In JavaScript, you're just getting a variable, and you can turn right around as assign it a numeric value, an object, or anything you like (it's typeless).
A parser is a tool to determine if certain input is syntactically correct and can convert the input to a specific data structure, if that's the case (as Mike Cargal explained). That means a parser is a tool to deal with the syntax of the input.
Specifying types and other meta information of the input is applying meaning to certain strings, which is commonly called semantic processing.
Knowing that a parser is a syntax tool should make clear that a parser cannot be used to apply semantics. It's important to differentiate between syntax and semantic, to understand which tool can do what.
How to apply semantics in the way you seem to want is a complete own topic and too broad to be handled in a single question.
I am implementing a spark process in java, and want to make, from a RDD of the same parametrized type, a Dataset<Try<MyPojo>> for some own made MyPojo class and where Try is the scala Try. In scala, the encoder would be made implicitly, but in java I need to provide it explicitly.
Now, I can get a working Encoder<MyPojo> using Encoders.bean(MyPojo.class). And I expect that there is some code to build an Encoder<Try<T>> from an Encoder<T> that is used by the scala implicit. But I cannot find it.
[Note: I just tried in scala and no implicit was found for type Try... So the question is valid in scala too]

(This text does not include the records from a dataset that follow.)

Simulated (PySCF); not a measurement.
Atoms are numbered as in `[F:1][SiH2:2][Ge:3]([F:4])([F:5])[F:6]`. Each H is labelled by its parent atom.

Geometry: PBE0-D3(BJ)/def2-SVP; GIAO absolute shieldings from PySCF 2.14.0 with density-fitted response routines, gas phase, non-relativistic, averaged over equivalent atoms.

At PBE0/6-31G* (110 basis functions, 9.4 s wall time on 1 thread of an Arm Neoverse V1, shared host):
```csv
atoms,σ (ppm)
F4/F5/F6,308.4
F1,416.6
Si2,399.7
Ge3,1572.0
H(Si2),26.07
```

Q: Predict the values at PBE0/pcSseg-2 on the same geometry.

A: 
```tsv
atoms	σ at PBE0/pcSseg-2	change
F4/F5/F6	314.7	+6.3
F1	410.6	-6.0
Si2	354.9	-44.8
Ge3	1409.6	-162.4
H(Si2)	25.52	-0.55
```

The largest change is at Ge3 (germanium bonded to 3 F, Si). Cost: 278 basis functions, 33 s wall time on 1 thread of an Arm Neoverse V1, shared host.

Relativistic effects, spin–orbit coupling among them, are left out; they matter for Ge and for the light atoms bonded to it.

So, how am I supposed to do?
After some search I reached to conclusion that
it is not possible (or maybe but it would be overly complicated)
and that's because it is not the way to use Dataset
At first, I considered Dataset to be a super, more generic, version of RDD. But it is not. Actually, it is less generic with respect to type because the type stored in dataset should be "flat" or "flatten-able".
Traditional Pojo have either a flat structure (each field has a value type that can be represented by one column) or can be flatten when fields has a Pojo type. On the other hand, there is no trivial way to "flatten" a type such as Try, which is basically either some type (MyPojo in the question) or an Exception.
And that conclusion also applies on all none-pojo type, such as interfaces which can have several implementation. Obviously this leads to a question: what about classes that are not pojo, eg. because that contains field of Try or interface type. Probably that Encoders.bean would fail at runtime. So much for type-safety...
Well, in conclusion, to solve my problem which is to keep track of failed items, I think I will go for an addition of an "error" column. Or something like that.
I'm trying to find some useful cases for reflection on my own and i've just discovered an interesting thought from this post:
it says,
say you have an object of an unknown type in Java
Can you provide a couple of examples of that with a plain English explanation?
I am so used to C++ & C# where I can type bool. In Java, I am required to type boolean. Also, it requires me to type String with uppercase 'S'. I would love to be able to create project wide aliases for these variable types to enable me to create variables by typing bool and string. Do you have any ideas?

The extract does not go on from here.